This week’s EIA Weekly Petroleum Status Report indicated that inventories of commercial crude rose a whopping 8.85 million barrels to 427 million and decreased to just three percent below normal for this time of year. The API reported that inventories rose by 3.6 million barrels while the WSJ survey predicted a gain of only 300,000 barrels. Refinery utilization fell by 1.8 percent to 90.9 percent, from 92.7 percent the prior week, accounting for some of the build in crude inventory. Total motor gasoline inventories increased by 333,000 barrels to 215 million barrels, decreasing to six percent below average. Distillates increased 100,000 barrels to 111.6 million barrels, or 23 percent below normal. Crude oil stocks at the key Cushing, OK, hub saw a decrease of 500,000 barrels to 24.8 million barrels, or 32 percent of capacity. Imports of crude were 6.8 million barrels vs 5.9 million barrels the prior week, while exports were 3.4 million barrels per day, down from 3.97 million barrels per day the prior week. Exports of refined products were 6.4 million barrels per day. U.S. oil production held at 12.1 million barrels per day vs 10.0 million barrels per day last year at this time. Volumes withdrawn from the Strategic Petroleum Reserve were 7.5 million barrels, which dropped the total inventory to 442 million barrels, the lowest level since 1984. The U.S. oil and gas rig count fell by one last week to 762, the third-straight weekly decline.

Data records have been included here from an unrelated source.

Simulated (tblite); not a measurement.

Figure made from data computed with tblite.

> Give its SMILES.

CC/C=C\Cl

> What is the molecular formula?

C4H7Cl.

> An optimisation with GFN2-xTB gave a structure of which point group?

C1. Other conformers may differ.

U.S. gasoline demand for the four-week period ending September 2 was down 7.9 percent from a year ago. In a partial effort to help with the UK’s energy crisis, newly elected Prime Minister Truss wants to lift the ban on hydrofracturing as part of her proposed energy plan. On the flip side, she is also calling for a cap on energy costs for the average British citizen, which could be a disincentive for those who produce and supply that energy. In the roller-coaster that is the U.S. equities market these days, all three major U.S. indexes moved higher but still look to settle lower on the week. The U.S. Dollar Index traded at a 20-year high this week but looks to settle only slightly higher week-on-week. A stronger greenback is normally bearish for oil prices.
Natural gas came off of its lofty heights this week as prices in the EU abated and the market eyed lower demand with fall approaching. October Henry Hub futures broke the $8.00/MMBtu level but rebounded slightly on a bullish inventory report. The EIA Weekly Natural Gas Storage Report showed an injection of 54 Bcf last week vs the 65 Bcf average and forecasts calling for 56 Bcf. Total stored gas now stands at 2.7 Tcf, around -7.6 percent vs year-ago levels and -11.5 percent from the five-year average. Construction has begun on three new U.S. LNG export facilities. Golden Pass LNG, Plaquemines LNG, and Corpus Christi Stage III could increase U.S. LNG export capacity by 5.7 Bcfd by 2025. Meanwhile, an estimated 100 new projects will focus on recovering methane from U.S. landfills. Coal-fired generation for the first half of 2022 was down 1.2 percent from a year earlier with natural gas gaining the market share.
Rigzone: What were some market surprises?
Until Thursday’s EIA Weekly Petroleum Status Report, the only quantifiable demand degradation appeared to be in China, yet the market took a precipitous fall Wednesday. We seemed to have changed from a perceived global oil supply shortage to a surplus in a matter of days.
Rigzone: What developments/trends will you be on the lookout for next week?
The summer driving season is over so demand for diesel and heating oil will be the primary drivers of support for oil prices. Distillate inventories are extremely low as we head into winter in less than 60 days.